In 1981, The Jam released the single “Absolute Beginners” backed with “Tales From The Riverbank.” In the liner notes for the band’s Dig The New Breed live album Paul Weller would describe 1981 as “an ‘horrible year for songs!”, yet he obviously cared enough about “Tales From The Riverbank” to have shepherded it through a few iterations, including an early charging version titled “We’ve Only Started” (first released in 1992 on the Extras compilation) and in a horn-driven arrangement issued as a fan-club flexidisc at the end of the year. Allegedly both he and his label Polydor regretted not choosing the song for the A-side of the single.
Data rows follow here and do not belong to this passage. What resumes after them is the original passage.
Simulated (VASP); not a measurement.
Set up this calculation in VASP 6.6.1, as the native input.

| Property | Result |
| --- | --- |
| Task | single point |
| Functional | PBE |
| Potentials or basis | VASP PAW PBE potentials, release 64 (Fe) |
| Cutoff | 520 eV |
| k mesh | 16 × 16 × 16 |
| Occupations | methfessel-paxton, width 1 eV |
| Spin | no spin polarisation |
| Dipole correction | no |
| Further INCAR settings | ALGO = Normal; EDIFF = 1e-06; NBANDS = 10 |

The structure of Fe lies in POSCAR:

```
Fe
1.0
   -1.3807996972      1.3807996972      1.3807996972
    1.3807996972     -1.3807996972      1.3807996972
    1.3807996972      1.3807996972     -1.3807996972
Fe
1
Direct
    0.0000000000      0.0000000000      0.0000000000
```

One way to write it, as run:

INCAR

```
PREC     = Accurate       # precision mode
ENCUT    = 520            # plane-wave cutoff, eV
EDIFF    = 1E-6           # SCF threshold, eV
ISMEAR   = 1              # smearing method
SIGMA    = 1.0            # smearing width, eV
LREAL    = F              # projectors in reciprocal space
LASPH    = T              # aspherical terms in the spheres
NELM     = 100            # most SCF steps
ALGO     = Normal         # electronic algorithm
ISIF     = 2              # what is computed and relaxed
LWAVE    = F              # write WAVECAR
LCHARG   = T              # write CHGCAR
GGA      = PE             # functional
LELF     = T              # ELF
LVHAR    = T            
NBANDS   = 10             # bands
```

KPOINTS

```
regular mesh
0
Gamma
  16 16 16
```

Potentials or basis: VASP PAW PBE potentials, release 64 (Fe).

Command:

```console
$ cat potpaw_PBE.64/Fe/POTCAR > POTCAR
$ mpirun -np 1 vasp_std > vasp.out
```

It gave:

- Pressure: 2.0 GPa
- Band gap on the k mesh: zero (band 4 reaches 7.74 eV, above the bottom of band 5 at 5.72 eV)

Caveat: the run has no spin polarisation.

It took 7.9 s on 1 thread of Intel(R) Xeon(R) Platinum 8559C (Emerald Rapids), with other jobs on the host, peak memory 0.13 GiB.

Seventeen years later, Weller would stroll along those same riverbanks. In 1998, he issued Modern Classics, a best-of compilation of his solo work, including with it a new single, “A Brand New Start,” an ironic title given its rearward-glancing b-side. “The Riverbank” is a curiosity: neither a remake nor a wholesale rewrite, it sounds like a spirit cousin to the original song, the new, affiliated title suggesting a relative once-removed. There are certainly family resemblances: “The Riverbank” emerges in a slow up-fade as does the ‘81 song; the moody and atmospheric arrangements, cast by trippy guitars, sitar, and feedback, are similar; the songs are only a couple seconds apart in length.
So why did Weller revisit the tune? To redress the wrong of relegating a personal favorite to a B-side? Like many artists with long, sustained careers, he has been known to pick his old songs up off the floor and see if they still fit; he’s performed onstage and recorded in the studio countless songs from his Jam, Style Council, and solo catalogues in differing arrangements and with competing intentions. (As I wrote about here, his 2018 live version of 1980’s “Boy About Town” was revelatory.) Weller occasionally approached the same song from different angles during his eclectic Style Council years—the journey from acoustic version to big-band arrangement of “Headstart For Happiness” was especially audacious—but he rarely retitled a song of his, that gesture alone indicating that there’s something distinct about “The Riverbank.”
The differences between the ‘81 and ‘98 recordings are subtle: Bruce Foxton’s memorable bass-line, the strong undertow in the original song, is gone in “The Riverbank” (though it’s impossible for me not to hum it anyway when I listen); Weller’s vocal a decade and-a-half down the line is more wistful, and gentler. In the last line of the opening verse the singer now wishes to spread “joy and love” in the listener’s heart rather than simply “hope,” and in the final line of the second verse Weller jettisons the “too many to the pound” lament about vanishing green spaces for the more expansive, and sentimental, “place of hope and of endless times.”
The chorus differs slightly, but intriguingly, the original’s
True, it’s a dream mixed with nostalgia
But it’s a dream that I’ll always hang on to, that I’ll always run to
Won’t you join me by the riverbank?
replaced with
The truest of dreams, I live and I wonder
But it’s the scene that I’ll always hang onto, that I’ll always run to
Join me by the riverbank?
In the ‘81 version the singer acknowledges that the bittersweet sentiment he sings about is part dream, part nostalgia—that is, it’s all lost. In the '98 version the tone’s less rueful to my ears, as the dream is now “the truest” of visions, casting a spell and inspiring wonder. Coupled with Weller singing the title phrase in a gently ascending melody against the ‘81 version’s descending melody, the mood in “The Riverbank” is one suffused with gratitude. It’s a warm invitation, now. Generous too is the bridge, which in the ‘81 version is spooky and positively Welleresque in its grumpiness: because life’s “too cynical,” we lose “our innocence” and “our very soul.” Seventeen years later he sings:
A magical leaving when it’s time to believe in
The magic between us, the magic of innocence
I might be hearing Measured for leaving in that first line—I can’t find the lyrics online anywhere—but the adult wisdom in the words that follow rings loud and clear. Weller was nearing the age of 40 when he wrote “The Riverbank,” an already-long career and a personal life of ups and downs behind him, and maybe he was taking stock in the value of cynicism—the language of his twenties—and questioning its shelf life. Or maybe the further he gets away from childhood days spent in the countryside along quietly streaming rivers the more he cherishes the memory and no longer feels that he must apologize for its romanticism. It's time to believe.
Listen to “Tales From The Riverbank” and “The Riverbank” back to back and the impression is of waking from a vivid dream, the particulars of which are already fleeing from memory in the moments of rousing. That was wild, the dreamer thinks, the same song but also different somehow, and he chases its wind-blown remnants the rest of the long day.